Principal component analysis on an unbalanced panel with mixed frequencies

BIS Quarterly Review  |  March 2013  | 
18 March 2013

(Extract from page 40 of BIS Quarterly Review, March 2013)

PCA requires that the input data series have certain properties. Variables must be stationary (ie without deterministic or stochastic trends), they should be of a comparable range of variation (ie have similar means and volatilities), and they should be defined over a common range of dates. Not all the original series we use (see Web Appendix for a list) fulfil these criteria. Most series are quarterly, but a few are observed only annually. Most series start in 1980 but some begin later. Finally, there is considerable variation across variables in terms of their units and amplitude. We deal with these problems through a series of adjustments that are fairly standard in the literature.

As a starting point, all the series are checked for stationarity by performing a battery of unit root tests: these are the Philips-Perron test, as well as autoregressive and trend-stationary Augmented Dickey-Fuller tests. The lag choice for the tests is based on the procedure suggested by Ng and Perron (1995) and the rule-of-thumb suggested by Schwert (1989). The variables that exhibit unit roots are then differenced in the final set. All variables are normalised by dividing by their standard deviation.
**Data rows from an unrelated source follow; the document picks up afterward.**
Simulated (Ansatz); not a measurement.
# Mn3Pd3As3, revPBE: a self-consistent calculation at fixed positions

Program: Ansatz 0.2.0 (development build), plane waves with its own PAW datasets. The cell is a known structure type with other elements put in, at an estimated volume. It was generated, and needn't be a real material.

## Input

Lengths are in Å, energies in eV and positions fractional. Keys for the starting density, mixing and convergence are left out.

In order to fill in missing observations due to the use of annual series or to extrapolating quarterly series beyond their observed range, we apply the EM algorithm proposed by Stock and Watson (2002). The algorithm is embedded in the process estimating the PCs and it comprises two steps. The first step involves the linear projection (regression) of those variables with missing observations on a balanced panel of PCs estimated on the basis of the quarterly series observed over the entire sample period. This projection is used in the second step to fill in the missing observations before a new set of PCs is estimated on the basis of the complete and projected series. The procedure is repeated until the process converges, namely the subsequent estimates of PCs are sufficiently close between iterations. In our case, this occurred after four to five iterations. As prescribed in Stock and Watson (2002), the details of the algorithm are slightly different depending on whether the interpolated series refers to a stock or flow variable, and whether it is in levels or first differences.

The final, balanced panel of variables at a quarterly frequency together with a one-quarter lag was used to calculate a final set of factors that were used in the forecasting exercise for the real variables. Stock and Watson (2002) argue that the inclusion of a one-period lag can go some way towards capturing the time dynamics of the financial variables in the estimated factors.